The minimum age to enter civilian law enforcement is typically 21. It’s just 18 for those committing to Uncle Sam. SFC Mark Ford, the school’s operations branch chief, said age doesn’t equal the degree of responsibility given to military police, who he believes bear more responsibility than their civilian counterparts.

“Law and order are just part of their five-piece mission. Their jobs can change focus daily, and they have to be flexible. But being multipurpose is what most of them enjoy about their jobs,” Ford said.

Police Duty

Military police have the choice of two occupational specialties: basic combat support MP and corrections specialist. Training for each specialty lasts nine weeks, much of it at Fort Leonard Wood’s Stem Village, a mock town featuring confinement facilities, residential structures, a bank and a theater.

Law-enforcement training starts with instruction on Miranda rights and military law, then proceeds to evidence collection, search and apprehension, police reports, and forms, vehicle inspection, traffic directing and convoy escorts, interrogations and interviews, and response to such incidents as suicide attempts, rape, damage to private property and domestic abuse.

MPs specializing in corrections branch off to hone skills they’ll need for running correctional and confinement facilities like the U.S. Army Confinement Facility-Europe at Coleman Barracks in Mannheim, Germany. Topics include the Army’s correctional system, custody and confinement procedures, and prisoner administration.

Whether assigned to a police station, a confinement facility or deployed to a combat zone, MPs must know how to give verbal commands, and conduct prone-position and wall searches. The ability to use force can seem a necessity for MPs, who may need to physically restrain perpetrators.

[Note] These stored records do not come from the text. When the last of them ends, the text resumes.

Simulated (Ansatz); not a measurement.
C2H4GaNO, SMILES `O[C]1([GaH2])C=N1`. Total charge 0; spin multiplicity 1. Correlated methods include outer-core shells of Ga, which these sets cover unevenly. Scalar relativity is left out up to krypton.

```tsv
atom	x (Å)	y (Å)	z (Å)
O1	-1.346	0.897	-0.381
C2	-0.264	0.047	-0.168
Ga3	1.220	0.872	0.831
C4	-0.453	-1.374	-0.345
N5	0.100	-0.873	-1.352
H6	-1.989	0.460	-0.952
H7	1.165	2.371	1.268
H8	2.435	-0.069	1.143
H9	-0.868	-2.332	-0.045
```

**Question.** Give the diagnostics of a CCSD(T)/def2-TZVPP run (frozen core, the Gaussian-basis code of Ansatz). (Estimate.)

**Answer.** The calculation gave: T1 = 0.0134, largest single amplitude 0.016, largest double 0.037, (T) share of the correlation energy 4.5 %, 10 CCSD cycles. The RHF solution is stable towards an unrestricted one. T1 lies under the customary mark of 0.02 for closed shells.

But it’s technique — not strength or violence — that they use to control subjects. “Unarmed self-defense is all about executing the right moves and striking in the right places. Body size and strength have nothing to do with it,” said drill sergeant SSG Michael Baker.

And though handcuffing may appear simple, Soldiers spend hours learning how and where to place handcuffs on both compliant and noncompliant subjects. “When we apprehend someone, we’re liable for their safety,” Ford said.


Lessons learned in Iraq have inspired the school’s leaders to keep training realistic and relevant with steady updates. Instruction on urban warfare, for example, has gone from one day to four. Rising populations and urban growth make it essential, instructors said.

“At some level, we’re always going to have boots on the ground, and we’re always going to need to fight and survive in cities — no matter what job specialty Soldiers have,” said CPT Chris Heberer, instructor for the MP Officer Basic Course.

Half the challenge of urban warfare is being prepared for all the variables. The other half is anticipating what will be on the other side of the door getting kicked down, or whether the enemy will lurk around the next corner or hover on a rooftop.

MPs providing security and reconnaissance operations in Iraq have also encouraged the addition of mobile-fire training. Beyond qualification on the 9mm pistol, recruits now head to the range to practice firing Mk. 19 grenade launchers and M-249s machine guns from atop moving vehicles.

“We’re shoulder to shoulder with combat-arms Soldiers,” Heberer said. “Commanders are realizing that we have a lot of knowledge and expertise to contribute and that an MP platoon brings an incredible amount of firepower to the battle.”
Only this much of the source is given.